Skyworth Group Calls 13 May 2026 AGM; Seeks 20% Issuance Mandate, 10% Buy-Back Limit and Re-election of Four Directors

Bulletin Express04-16 17:03

Skyworth Group Limited will hold its annual general meeting (AGM) on 13 May 2026 at United Centre, Admiralty, Hong Kong. Key resolutions to be tabled include fresh general mandates for share issuance and repurchase, and the re-election of four directors.

Share Issuance Mandate • Board requests authority to allot and deal with up to 378.40 million new shares—equivalent to 20% of the 1.89 billion issued shares (excluding treasury shares) recorded on the latest practicable date, 10 April 2026. • The mandate also allows the number of repurchased shares (see below) to be added back to the issuance limit.

Share Repurchase Mandate • Directors seek approval to buy back up to 189.20 million shares, or 10% of the current issued share capital. • The company held no treasury shares as of 10 April 2026. • Any repurchased shares may be cancelled or held in treasury, subject to Listing Rules and Bermuda law.

Director Re-elections • Executive Directors: Lin Jin (Chairman) and Shi Chi (CEO). • Independent Non-executive Directors: Cheong Ying Chew, Henry and Sun Wei Yung, Kevin. – The nomination committee confirmed both INEDs’ independence—Mr Cheong despite serving more than nine years. – Remuneration (per current contracts): Lin Jin and Shi Chi each receive RMB 500,000 director’s fee plus up to RMB 3.00 million salary; INEDs Cheong and Sun are entitled to HKD 528,000 annually as director’s fee.

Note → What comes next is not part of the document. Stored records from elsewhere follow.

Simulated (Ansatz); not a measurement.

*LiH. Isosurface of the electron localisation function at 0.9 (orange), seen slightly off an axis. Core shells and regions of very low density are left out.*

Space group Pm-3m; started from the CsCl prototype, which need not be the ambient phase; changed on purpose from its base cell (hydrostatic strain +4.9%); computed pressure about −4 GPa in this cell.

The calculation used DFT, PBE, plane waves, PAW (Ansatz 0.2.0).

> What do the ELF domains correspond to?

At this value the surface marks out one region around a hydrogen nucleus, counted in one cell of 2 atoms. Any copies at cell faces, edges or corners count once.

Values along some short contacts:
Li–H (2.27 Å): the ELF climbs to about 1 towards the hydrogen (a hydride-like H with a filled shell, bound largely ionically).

Register Closure • Share transfer registration will be suspended from 8 May 2026 to 13 May 2026, inclusive. Shareholders must lodge transfers by 4:30 p.m. on 7 May 2026 to qualify for AGM attendance and voting.

Auditors and Other Business • Re-appointment of Deloitte Touche Tohmatsu as external auditor for 2026 and authorisation for the board to set its remuneration will also be put to vote. • All AGM resolutions will be decided by poll as required under Hong Kong Listing Rules.

The board recommends shareholders support all proposed resolutions, citing additional capital-management flexibility and continuity in board composition.